The government last week announced the merger of 10 state-owned banks into four. One of them is the merger between Syndicate Bank and Canara Bank.
To discuss the merger in detail, CNBC-TV18 spoke with RA Sankara Narayanan, MD & CEO of Canara Bank and Mrutyunjay Mahapatra, MD & CEO of Syndicate Bank.
"As far as the amalgamation is concerned, it is from the same culture, same area and same region but don’t see any immediate closing of any ATMs or branches but we are confident that synergy will be used for higher growth and being the number four bank in a combined entity,” Narayanan said on Tuesday.
"The synergies would be used for better reach of customers", said Narayanan, adding that they had a combined business of Rs 15.2 lakh crore along with 10,300 branches, which would be used for adding up more customers.
"With 27 banks now becoming 12 banks now there would be greater potential to improve on regional business as well as a national business. Another advantage is that Canara Bank is widespread across India and not only in South India, similarly, Syndicate also has an equal presence", said Narayanan.

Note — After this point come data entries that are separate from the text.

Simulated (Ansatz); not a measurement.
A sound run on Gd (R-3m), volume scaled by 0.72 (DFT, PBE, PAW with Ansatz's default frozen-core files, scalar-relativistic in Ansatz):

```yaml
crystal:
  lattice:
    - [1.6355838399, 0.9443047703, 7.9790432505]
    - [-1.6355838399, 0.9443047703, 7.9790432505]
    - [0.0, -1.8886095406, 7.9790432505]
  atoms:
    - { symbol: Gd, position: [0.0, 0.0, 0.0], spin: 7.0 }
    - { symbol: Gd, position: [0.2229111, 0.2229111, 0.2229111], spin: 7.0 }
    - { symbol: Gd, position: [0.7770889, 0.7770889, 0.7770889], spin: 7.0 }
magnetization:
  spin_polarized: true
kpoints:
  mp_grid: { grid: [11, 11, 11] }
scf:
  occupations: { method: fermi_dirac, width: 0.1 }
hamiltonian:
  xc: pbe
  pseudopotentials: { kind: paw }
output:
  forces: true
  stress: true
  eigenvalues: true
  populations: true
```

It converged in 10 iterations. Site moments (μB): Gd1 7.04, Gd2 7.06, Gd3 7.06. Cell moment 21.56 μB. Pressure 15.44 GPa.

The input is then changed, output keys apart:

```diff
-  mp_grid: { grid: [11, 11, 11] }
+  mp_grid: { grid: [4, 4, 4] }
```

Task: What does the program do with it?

Mahapatra is of the view that the merger between Syndicate and Canara was one of the best of the four mergers that were announced by the government. “Today’s newspapers have termed that the Syndicate and Canara Bank merger will be most value accretive for shareholders because of the synergies,” he said.
Talking about the synergies, Mahapatra said, "Syndicate has larger number of branches in UP and Andhra Pradesh, while in Delhi both of the banks together would now have 400 branches. There will not be a single territory left out of the merged entity which will have tremendous power in addition to cost reduction potential."